500 Rum
What Is 500 Rum?
500 Rum is a popular rummy variant with one important twist: you score points for every card you successfully meld onto the table, not just for going out. This changes the strategy completely — you want to meld as many high-value cards as possible during the game, not just race to empty your hand. The player with the highest total score when someone reaches 500 wins.
What You Need
- One standard deck of 52 playing cards (use two decks for five or more players)
- Two to eight players
- Paper and pen for scoring
Card Values
- Ace: 15 points when used in a high sequence (Q-K-A) or alone; 1 point when used low (A-2-3)
- Face cards (King, Queen, Jack): 10 points each
- Number cards 2 through 10: face value
Understanding Melds
A meld is a valid group of cards you lay face-up on the table to score points. There are two types:
- Set: Three or four cards of the same rank, any suits. Example: three Jacks.
- Run: Three or more consecutive cards all of the same suit. Example: 5♥ 6♥ 7♥ 8♥.
Setting Up the Game
- Shuffle all cards.
- Deal cards face-down: 13 cards each for two players; 7 cards each for three or four players; 6 cards each for five or more.
- Place remaining cards face-down as the stock pile.
- Flip the top card face-up to start the discard pile. Spread it so all cards remain visible as the game progresses — in 500 Rum, the entire discard history stays visible.
How to Play — Step by Step
- Draw: Take one card from the stock pile, OR take any card from the discard pile. Here is the key rule about taking from the discard pile: you may take ANY card in the pile — not just the top card. However, if you take a card from the middle of the pile, you must also take every card above it, and you must immediately meld the specific card you chose.
- Meld: You may lay down any valid melds face-up on the table. Each card melded scores its point value for you immediately.
- Lay off: You may add cards from your hand onto any meld already on the table — yours or any other player’s. Each card you lay off also scores its point value.

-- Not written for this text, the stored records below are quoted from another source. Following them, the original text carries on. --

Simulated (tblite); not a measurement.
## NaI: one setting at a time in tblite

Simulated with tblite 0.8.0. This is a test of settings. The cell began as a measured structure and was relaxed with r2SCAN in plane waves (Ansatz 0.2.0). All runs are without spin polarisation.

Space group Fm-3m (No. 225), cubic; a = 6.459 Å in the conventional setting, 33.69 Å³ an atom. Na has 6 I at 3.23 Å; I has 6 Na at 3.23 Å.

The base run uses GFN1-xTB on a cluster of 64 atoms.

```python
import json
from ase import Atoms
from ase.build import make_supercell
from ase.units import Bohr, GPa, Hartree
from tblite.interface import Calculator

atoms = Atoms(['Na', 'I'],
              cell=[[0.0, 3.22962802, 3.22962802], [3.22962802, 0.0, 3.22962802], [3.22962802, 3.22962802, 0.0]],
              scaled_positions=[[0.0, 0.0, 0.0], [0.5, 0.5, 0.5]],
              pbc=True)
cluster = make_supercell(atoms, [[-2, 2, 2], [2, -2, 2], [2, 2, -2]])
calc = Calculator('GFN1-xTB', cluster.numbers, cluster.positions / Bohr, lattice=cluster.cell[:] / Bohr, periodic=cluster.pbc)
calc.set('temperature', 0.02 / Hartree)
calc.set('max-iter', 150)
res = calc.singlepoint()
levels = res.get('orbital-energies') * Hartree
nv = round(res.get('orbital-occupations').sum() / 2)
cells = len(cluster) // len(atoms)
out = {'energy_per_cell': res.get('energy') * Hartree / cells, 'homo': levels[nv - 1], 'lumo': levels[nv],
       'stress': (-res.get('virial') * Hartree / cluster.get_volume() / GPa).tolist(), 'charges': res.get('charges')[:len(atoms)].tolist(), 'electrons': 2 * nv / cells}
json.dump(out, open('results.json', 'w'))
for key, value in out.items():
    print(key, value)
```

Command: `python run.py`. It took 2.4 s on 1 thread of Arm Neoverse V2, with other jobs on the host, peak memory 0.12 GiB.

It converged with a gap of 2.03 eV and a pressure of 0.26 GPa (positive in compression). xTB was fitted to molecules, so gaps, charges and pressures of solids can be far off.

- Discard: Play one card face-up onto the discard pile to end your turn.
Going Out
When a player plays their last card — either by melding, laying off, or discarding — the round ends. The player who goes out scores zero penalty for that round.
Scoring
When someone goes out, every player adds up the point values of cards they successfully melded during the round. Then they subtract the point values of cards still in their hand. Your net score for the round is added to your running total. A player can have a negative round score if they have many unmelded cards.
Winning
When any player’s cumulative score reaches 500 or more, the game ends. The player with the highest total score wins — not necessarily the player who just went out.
Tips for New Players
- Meld early and often — you score for every card on the table, so don’t hold back waiting for a perfect hand.
- Taking deep cards from the discard pile can be very rewarding if you get a high-value card you need, but you must take everything above it — sometimes that’s a lot of extra cards.
- High-value cards like Aces and face cards score the most when melded but cost the most if they’re stuck in your hand when someone goes out.